Franco-Saxon Decoration

Franco-Saxon manuscript decoration

Manuscripts decorated in the Franco-Saxon style are some of the most visually stunning signs of the flow of inspiration and connections across the English Channel in the early Middle Ages. Emilia Henderson examines the design and production of these works.

The term ‘Franco-Saxon’ (alongside variants such as ‘Franco-Insular’) has been used since the mid-19th century to describe the mixed heritage of the decoration, page layout, and script features of these manuscripts. The ‘Franco’ part of the term refers to Francia, that is, the kingdom of the Franks where these manuscripts were made. While the territories controlled by the Franks expanded greatly under the early rulers of the Carolingian dynasty, who ruled intermittently from 751 to 987, their heartlands remained in an area roughly corresponding to modern-day France and southwest Germany. The other half of the term refers to the incorporation of decorative motifs from Anglo-Saxon and Irish manuscript art of the seventh and eighth centuries, and reflects the synonymous use of anglais and saxon, to mean ‘English’, in early French scholarship.

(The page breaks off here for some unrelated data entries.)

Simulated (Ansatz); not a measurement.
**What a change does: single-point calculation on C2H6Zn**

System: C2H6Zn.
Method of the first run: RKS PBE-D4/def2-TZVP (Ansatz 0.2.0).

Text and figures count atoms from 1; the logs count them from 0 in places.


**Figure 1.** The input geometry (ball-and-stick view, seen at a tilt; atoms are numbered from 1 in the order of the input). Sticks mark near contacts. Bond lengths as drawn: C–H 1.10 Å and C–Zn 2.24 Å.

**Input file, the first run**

The defining features of the style include intricate geometric knotwork patterns, designs made up of intertwining stylised creatures, and the heads of birds or other animals at the end of letters. These characteristics are usually referred to as ‘Insular’, derived from their use in art on the islands of both Britain and Ireland (and in the Continental monasteries founded by Anglo-Saxon or Irish monks).

Otho-Corpus Gospels

Cotton MS Otho C V, f. 28r

Opening three letters of the first word of the Gospel of St Mark (British Library, Cotton Otho C. V, f. 28r, detail)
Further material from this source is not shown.